The Town Council approved the La Sima Crossing site plan, a roughly 30,000-square-foot retail development anchored by a roughly 20,000-square-foot Spice Hut grocery, with a condition that a professional traffic impact analysis (TIA) determine opening timing and truck restrictions.

The Prosper Town Council voted unanimously to approve the La Sima Crossing site plan, while requiring a traffic impact analysis before construction proceeds to determine when the development can open.

The site plan, which staff said is part of an existing PD-2 zoning designation, covers a roughly 30,000-square-foot retail facility with about 20,000 square feet planned for a grocery tenant identified as Spice Hut and roughly 10,000 square feet for secondary retail uses. The council approved the plan after the Planning and Zoning Commission recommended approval with the added condition that a professional TIA be completed before a certificate of occupancy is issued.

The requirement for a TIA grew out of resident concerns and Planning and Zoning deliberations about traffic at the La Sima and U.S. 380 intersections and how the currently incomplete Richland roadway would affect ingress and egress. Planning staff told the council that Richland currently has only two lanes adjacent to the proposed development and that the project would be required to construct additional lanes on the portion of Richland within the development’s frontage.

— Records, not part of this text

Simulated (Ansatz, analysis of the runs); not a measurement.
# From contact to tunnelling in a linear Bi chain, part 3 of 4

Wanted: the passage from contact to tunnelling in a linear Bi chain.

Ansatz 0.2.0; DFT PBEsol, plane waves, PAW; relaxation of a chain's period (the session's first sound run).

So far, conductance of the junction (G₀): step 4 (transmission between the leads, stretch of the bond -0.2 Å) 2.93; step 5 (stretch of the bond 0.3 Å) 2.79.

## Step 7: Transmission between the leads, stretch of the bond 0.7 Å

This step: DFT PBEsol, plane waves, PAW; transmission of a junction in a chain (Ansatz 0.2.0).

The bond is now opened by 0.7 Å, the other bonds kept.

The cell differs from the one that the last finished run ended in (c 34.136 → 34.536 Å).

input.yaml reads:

David Hoover, senior planning staff, said the neighborhood reaction reflected confusion about zoning and traffic. “The primary concern was, people didn't realize that the zoning was already in place,” Hoover told the council. He also described the project’s scale: “It was part of the old PD 2. The use, it's about a 30,000 square foot, little less, of facility. About 20,000 of it is a grocery store.”

Councilmembers pressed staff about several operational details raised by residents, including whether 18-wheelers would be permitted to deliver at the site and whether parking counts were adequate. Staff said the TIA could recommend limits on heavy-truck access and that the store size (under 20,000 square feet) made large-tractor-trailer deliveries less likely. On parking, staff said the plan lists 119 spaces required and 120 provided under the applicable ratios.

Councilmembers also asked whether outdoor covered seating shown on the plan could be removed; staff said the outdoor area is a permitted use under the existing PD zoning and could not be eliminated at the site-plan stage. The planning commission’s 3–1 recommendation included the condition that the TIA be completed prior to opening so the timing of any off-site road construction and required internal road improvements could be tied to a certificate of occupancy.

Councilmember discussion acknowledged sympathy with residents’ traffic concerns, but several members said the site plan, combined with the TIA requirement and possible delivery restrictions, struck an appropriate balance between neighborhood impacts and development. A council member moved to approve item 8 with the Planning & Zoning recommendations; the motion was seconded and passed unanimously.

The council did not vote on any zoning changes for the site during the meeting; staff emphasized the parcel is already zoned for the uses proposed and the council’s action approved the site plan with the traffic-study condition.